Review of Week 5
The work from week 5 was instructive and reviewing how things proceeded
is relevant education. I had seen a target, had already done my research
into the needs of an informed group of educators (you and our prior work
in the course) and begun my concept paper. In a rather short period of
time ( a few days) grant concepts were forming and I had reached step 8
of the grantsmanship process, the Search
for Stakeholders. The first team of stakeholders that I reached out
to was you, the course participants, asking for a reading of the RFP and
for written grant ideas at the concept paper level. You represent the kind
of group that you will need form and nuture in your 077 work when you see
a potential grant target. (That is, you need to pull together your own
group within your school district that is interested in helping you with
grant proposals in educational technology and bring them along. The more
you teach this group, the faster you will be able to move in handling ever
larger grants. Further, the activity of building such a group while you
are in the 077 program is that you have claim on leadership activities
that draw the attention of leadership within your district as well as providing
an important topic to talk about in a job interview. Choose this group
wisely. From time to time you will also need to draw on others in other
school districts, so you need to keep each other in mind in the years ahead
in tackling bigger grants.)
Next, I brought in another faculty member with needs and interests in this area. Further, I called our regional DPI Consultant and found out that DPI was already pulling together their own team. However, Dr. Mims and I were never able to get a response from the central DPI leadership in time for me to lay out related assignments. Therefore, as of this Wednesday morning this particular RFP chase is over. This course will not pursue it further with additional writing. Your concept papers related to the large scale collaborative grant are still due as concept paper 2. Please so name your files and the paper heading. However, your thinking and ideas in this paper still represent important work about state initiatives that need evaluation treatment in your school or district. That is useful thinking that may have many different applications. If you are creative, you will find other ways to apply that work for future grant proposals.
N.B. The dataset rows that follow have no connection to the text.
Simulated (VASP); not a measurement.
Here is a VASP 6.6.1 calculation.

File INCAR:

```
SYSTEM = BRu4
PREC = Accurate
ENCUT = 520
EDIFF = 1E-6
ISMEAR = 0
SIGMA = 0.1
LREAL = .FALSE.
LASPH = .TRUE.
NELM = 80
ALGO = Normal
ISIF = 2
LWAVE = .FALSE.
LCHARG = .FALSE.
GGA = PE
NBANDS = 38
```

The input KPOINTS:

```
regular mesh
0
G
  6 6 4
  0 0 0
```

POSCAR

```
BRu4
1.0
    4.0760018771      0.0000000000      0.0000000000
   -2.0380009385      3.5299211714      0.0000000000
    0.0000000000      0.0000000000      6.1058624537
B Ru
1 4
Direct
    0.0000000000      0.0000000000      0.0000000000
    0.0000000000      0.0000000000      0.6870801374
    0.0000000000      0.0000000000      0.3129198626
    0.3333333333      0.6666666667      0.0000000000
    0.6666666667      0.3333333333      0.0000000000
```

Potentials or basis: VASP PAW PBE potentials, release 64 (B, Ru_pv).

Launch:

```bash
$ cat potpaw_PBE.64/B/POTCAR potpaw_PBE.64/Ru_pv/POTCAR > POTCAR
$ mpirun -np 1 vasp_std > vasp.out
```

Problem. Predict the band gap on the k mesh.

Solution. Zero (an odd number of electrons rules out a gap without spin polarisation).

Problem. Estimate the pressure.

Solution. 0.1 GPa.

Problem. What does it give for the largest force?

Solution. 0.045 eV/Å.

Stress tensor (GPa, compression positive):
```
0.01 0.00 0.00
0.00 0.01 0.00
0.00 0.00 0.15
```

Part of the lesson here is that this is typical of the kind of leadership required in leading grant development. You have to know when to call it quits. Yes, we could have worked out our own proposal and submitted it, but it was my judgment call that without the immediate input of the next circle of stakeholders at the state level, we could not be competitive given the short timeline. Given the significant amount of time that grants can take, it is important to not chase after everything, ignoring all odds.
Remember that you also have a concept paper 3 due as well.
The NECC (the National Educational Computing Conference) is growing in importance, in large part because of its ability to attract players that invent policy and planning and effectively attract those with political interests on the national stage to contributing to such policy. Based on their work, I am moving it to my "must attend" list for next year and would hope that you can begin your planning for the funding to get there. This might be NECC's finest year to date which leads to the readings for this week. The "21st century" document includes an impressive array of corporations capable of contributing foundation money to the cause. It is time to get ideas in order.
1. This is an overview. Start here. Schools urged to teach ‘21st-century’ skills, eSchool News, By Cara Branigan, Associate Editor, eSchool News, July 7, 2003.
2. Read Partnership for 21st Century Skills, http://www.21stcenturyskills.org and the links on this page:
3. AOL Time Warner Foundation http://aoltimewarnerfoundation.org . Note that this is a private foundation which should reduce the complications of collaborative participation with the Cherokee and private schools.
4. Write your concept paper 4 with these readings as background and the Time Warner Foundation in the foreground as the funding source for a collaborative project that involves all of us. That is, each of you will need to develop a proposal relevant to where you now are employed, yet will fit can connect with each other in some over-arching way.
The goal then is to explore the concept of an educational technology grant that connects the Cherokee (Elizabeth Abbott), Debbie (Carolina Day School), Ezel (Georgia), Western Carolina University, and public schools in North Carolina (Kelby, Rae, Lori, and Angie). Given the slant of the writings that are assigned for this period, I want you to think along the lines of community based problem solving, in which part of the grant funding is used to build a central web-based database of real community questions. Each of your communities has its own database, yet each feeds a master database. That is, you can examine just the questions of your own community, or search the master database of questions to look for issues and problems in common across our shared region. This system will have its own director that maintains the database and recruits teachers and community participation across our region.
The other part of the grant funding is used to build whatever training, hardware and software resources are necessary to build problem solving capacity in some scaled way in your school or district. By scaled I mean that in year 1 only a few will be involved, and then expand the number of participants for year two and three. For example, in the first year, only the Gifted and Talented Program might be involved. The second year high school teachers might become involved. The third year, middle level and elementary students might be added. Each school or school district might choose their own way to scale across three years.
Different content areas will be able to pull out different kinds of authentic problems to use in their curriculum by use of appropriate field headings in the database. Teachers will also be able to propose question areas that they would like to have real problems generated by the community. A monthly and annual report of the number of questions acquired and the number responded too will be generated by the database director. Questions that prove more challenging in getting a useful response will be taken to a committee of Western Carolina's graduate school who will decide if they can find appropriate classes and courses in which further contributions to the question will come.
At this point, create a budget for what you think you really need without any knowledge of what the Foundation might really provide. From that I will build a collaborative budget out of your individual budgets. Leadership is being able to see what is not and invent a way to make it visible. Give it your best. Bounce your ideas off each other via email or IM if you need feedback.